The pic above is of a galactic cluster that's 13.5 billion ly away.
How did we get here before light from this cluster did? Even given a few moments of hyper-expansion immediately after the Big Bang -- which may have given us a bit of a head start on the light -- how could all the mass in the Milky Way and beyond have gotten here before it, especially since, from "our" point of view, the light has been closing the gap at c, and started closing the gap 13.5 billion years ago when the universe was much smaller than it is today?
I'll believe what you say. But I probably won't understand it because of a million bad assumptions on my part. :-)
How did we get here before light from this cluster did? Even given a few moments of hyper-expansion immediately after the Big Bang -- which may have given us a bit of a head start on the light -- how could all the mass in the Milky Way and beyond have gotten here before it, especially since, from "our" point of view, the light has been closing the gap at c, and started closing the gap 13.5 billion years ago when the universe was much smaller than it is today? The trick is that the different observers will disagree on the size of the gap, thanks to relativity.

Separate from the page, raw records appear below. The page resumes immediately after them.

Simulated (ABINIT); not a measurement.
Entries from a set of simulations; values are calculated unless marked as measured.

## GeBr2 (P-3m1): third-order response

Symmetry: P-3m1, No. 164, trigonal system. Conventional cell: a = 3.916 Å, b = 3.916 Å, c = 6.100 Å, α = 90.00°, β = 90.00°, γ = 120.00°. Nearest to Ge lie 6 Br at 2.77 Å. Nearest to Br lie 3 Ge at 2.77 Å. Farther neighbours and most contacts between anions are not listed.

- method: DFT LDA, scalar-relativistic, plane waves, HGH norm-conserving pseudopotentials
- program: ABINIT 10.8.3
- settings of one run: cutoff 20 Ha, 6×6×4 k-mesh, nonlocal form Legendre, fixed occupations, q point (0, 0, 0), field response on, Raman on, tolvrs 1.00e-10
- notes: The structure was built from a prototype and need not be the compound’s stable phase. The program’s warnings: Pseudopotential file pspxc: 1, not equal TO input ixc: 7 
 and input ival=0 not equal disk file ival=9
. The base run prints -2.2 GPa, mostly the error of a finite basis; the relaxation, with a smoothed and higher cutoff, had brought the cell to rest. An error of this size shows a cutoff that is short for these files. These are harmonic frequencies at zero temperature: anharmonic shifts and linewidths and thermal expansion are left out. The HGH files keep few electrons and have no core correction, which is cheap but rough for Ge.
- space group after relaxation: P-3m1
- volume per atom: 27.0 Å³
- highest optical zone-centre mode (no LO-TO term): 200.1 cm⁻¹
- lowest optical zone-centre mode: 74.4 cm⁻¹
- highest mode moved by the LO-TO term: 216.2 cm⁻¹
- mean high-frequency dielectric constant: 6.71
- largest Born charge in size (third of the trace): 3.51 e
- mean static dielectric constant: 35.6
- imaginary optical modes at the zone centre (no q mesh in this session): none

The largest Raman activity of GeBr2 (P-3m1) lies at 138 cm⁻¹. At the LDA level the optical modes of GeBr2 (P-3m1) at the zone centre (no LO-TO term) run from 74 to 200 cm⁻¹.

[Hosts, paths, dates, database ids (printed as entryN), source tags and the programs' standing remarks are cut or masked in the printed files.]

Let's start with a "neutral" observer, who is equidistant between the Earth and the distant cluster, and with respect to whom they are moving at equal and opposite velocities. What does he see?
At some distance between the Earth and the cluster, the cluster lets out a pulse of light. (We will also assume that the observer sees the Earth let out a pulse of light towards the cluster, at exactly the same moment.) The light moves towards the Earth at a velocity c. In the observer's rest frame, the time it takes is much larger than the initial distance divided by the velocity. This is because the Earth is moving away from the cluster; the light is trying to hit a moving target. By the time the light catches up to the Earth, it has moved a considerable distance. Even Newton would have understood this.
But what does it look like from the Earth's point of view? Well, that's very different. There are a number of post-Newtonian concepts at work here. I'll spare you the math, but trust me, it works out.
First of all, the distance from the Earth to the cluster, at the moment the Earth lets out its pulse, is actually shorter (yes, shorter) than what was observed by the "neutral" observer. (I'm assuming that all observers correct for the finite speed of light when making distance calculations, of course.) This is because of the Lorentz-Fitzgerald contraction along the direction of motion.
Also, as you know, the light is also moving at c with respect to the Earth, whereas Newton would have expected a smaller velocity (using Galilean relativity). Both of these factors make it seem like the light should get here in short order.
But that assumes that all observers will agree upon the time that the pulse is released. In reality, that isn't so. Two events that are simultaneous in one frame of reference will not be simultaneous in another. In this case, from the Earth's perspective, the pulse of light does not get emitted by the cluster until well after the Earth sends out its pulse.
From the Earth's point of view, events are unfolding much more slowly on the distant cluster, even after you correct for the Doppler effect (finite light speed). This effect is called "time dilation".
There are parts of the universe that are moving so quickly away from us that, even though we were only a tiny distance apart at one time, they haven't had time to begin forming material objects. In that part of the universe, from our point of view, the Big Bang is still going on. And in those references frames, at a time when there are galaxies and worlds in those places, the Earth hasn't yet had time to form.
(I stress that that isn't an illusion of perspective; I'm assuming that we compensate for the finite speed of light. What I'm making is a point about the nature of time itself.)